Members of the Kuomintang who visit China are ‘lying and eating and drinking’, a Chinese military strategist argues.
Speaking in a recent interview, People’s Liberation Army (PLA) Major General Zhu Chenghu reserved harsh words for the Chinese Nationalist Party (KMT), the party in Taiwan that, according to the narrative, is supposed to be Beijing’s “natural ally” in promoting the unification of the two sides of the Taiwan Strait.
“Today’s KMT is no longer the KMT of yesterday,” Zhu, a military strategist and former dean of China’s National Defense University, told reporters, adding that party members who visit China and ostensibly support unification are all, in reality, doing little more than “lying and eating and drinking.”
Zhu, described by the Washington Post as one of China’s leading military minds, also bemoaned the “ambiguous” position of the KMT on cross-Strait issues. Under former president Ma Ying-jeou (2008-2016), the KMT had at least retained some of its commitment to the “one China” principle (though it insisted on different interpretations), he said. But today, the “one China” principle “has disappeared from their [KMT] minds and the issue of the unification of the Chinese nation [sic] has disappeared.”
The KMT is “cheating,” Zhu lamented, and its mainstream no longer advocates unification.

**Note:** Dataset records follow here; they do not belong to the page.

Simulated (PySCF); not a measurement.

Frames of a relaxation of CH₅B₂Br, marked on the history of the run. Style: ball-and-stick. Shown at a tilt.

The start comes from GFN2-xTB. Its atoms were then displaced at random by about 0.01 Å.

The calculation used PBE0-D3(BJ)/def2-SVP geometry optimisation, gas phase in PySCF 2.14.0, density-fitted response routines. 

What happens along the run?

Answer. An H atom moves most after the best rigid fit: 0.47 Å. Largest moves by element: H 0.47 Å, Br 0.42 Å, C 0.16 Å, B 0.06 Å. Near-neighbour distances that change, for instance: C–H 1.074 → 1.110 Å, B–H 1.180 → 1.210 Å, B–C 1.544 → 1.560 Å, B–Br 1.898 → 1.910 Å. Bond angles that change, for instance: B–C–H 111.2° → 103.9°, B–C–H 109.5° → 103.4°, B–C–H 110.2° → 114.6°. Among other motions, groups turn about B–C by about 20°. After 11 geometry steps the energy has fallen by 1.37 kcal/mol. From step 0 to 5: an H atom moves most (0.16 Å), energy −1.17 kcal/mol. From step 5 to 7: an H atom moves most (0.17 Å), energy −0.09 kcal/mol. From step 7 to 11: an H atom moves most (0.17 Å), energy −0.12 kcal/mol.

At this point it is difficult to tell whether this realization, late as it is, has gained currency within the PLA and the Chinese Communist Party (CCP). What is more certain is that by the beginning of president Ma’s second term, Beijing was already losing faith in the ability of its supposed counterpart to deliver on unification, which only became more apparent after the Sunflower Movement in March and April 2014. Yes, some members of the KMT spoke in favor of unification (at her detriment, as Hung Hsiu-chu discovered in 2015), and indeed a handful of its gerontic members — people like former party chairman Lien Chan and former premier Hau Pei-tsun — are undoubtedly committed to the cause. But what is indubitable — and Zhu is certainly right on that point — is that today’s KMT is no longer the KMT of yesterday.
The reasons for this shift go well beyond the “ethnic” identity of the current KMT chairman, Wu Den-yih, who hails from the party’s Taiwanese faction. Demographics, as well as Taiwan’s democratic political environment, is to blame for this phenomenon. For one thing, a majority of KMT politicians who are active today were born in Taiwan rather than China, meaning that attachment to the “mainland,” which certainly was a factor in their parents’ and grandparents’ generations, has been much diluted. Democracy, meanwhile, now compels politicians who seek election to reflect the wishes of the majority of their constituents. And in today’s environment, whether a voter is “green” or “blue,” a supermajority opposes Taiwan (or the Republic of China) becoming part of the People’s Republic of China (PRC). The voters oppose such an outcome, and so do the party members themselves, most of whom having also accepted liberal-democracy as their way of life.
The “lying and eating and drinking,” as Maj.-Gen. Zhu puts it, is mostly theatrics, a demonstration, or so the party claims, that the KMT is better at handling cross-Strait relations, at ensuring stability and protecting business interests than the DPP.
In this environment, promoting unification is political suicide for any candidate. Parties that do so, such as the New Party and Chang An-le’s (“White Wolf”) China Unification Promotion Party (CUPP), are marginal and stand little chance of ever getting anyone elected in municipal, legislative or national elections, and act more as members of a civil society aiming to put pressure on society and governing institutions (and Beijing is avowedly regarding those two as partners in its efforts to achieve unification).
Thus, for the majority of KMT members who visit China — especially at a time when Beijing has made it a policy to prevent representatives of the ruling Democratic Progressive Party (DPP) from doing so — the visits are not so much about working toward unification as they are part of the political games that must be played in a democracy. The “lying and eating and drinking,” as Maj.-Gen. Zhu describes the inaction, is mostly theatrics, a demonstration, or so the party claims, that the KMT is better at handling cross-Strait relations, at ensuring stability and protecting business interests than the DPP. It’s about gaining a political advantage, about securing votes back home, especially when a DPP administration becomes, as it is now, the object of Beijing’s retaliation for refusing to play into its “one China” game. And who, after all, would say no to free trips, meals and indeed drinking — with perhaps some lucrative business opportunities in the process?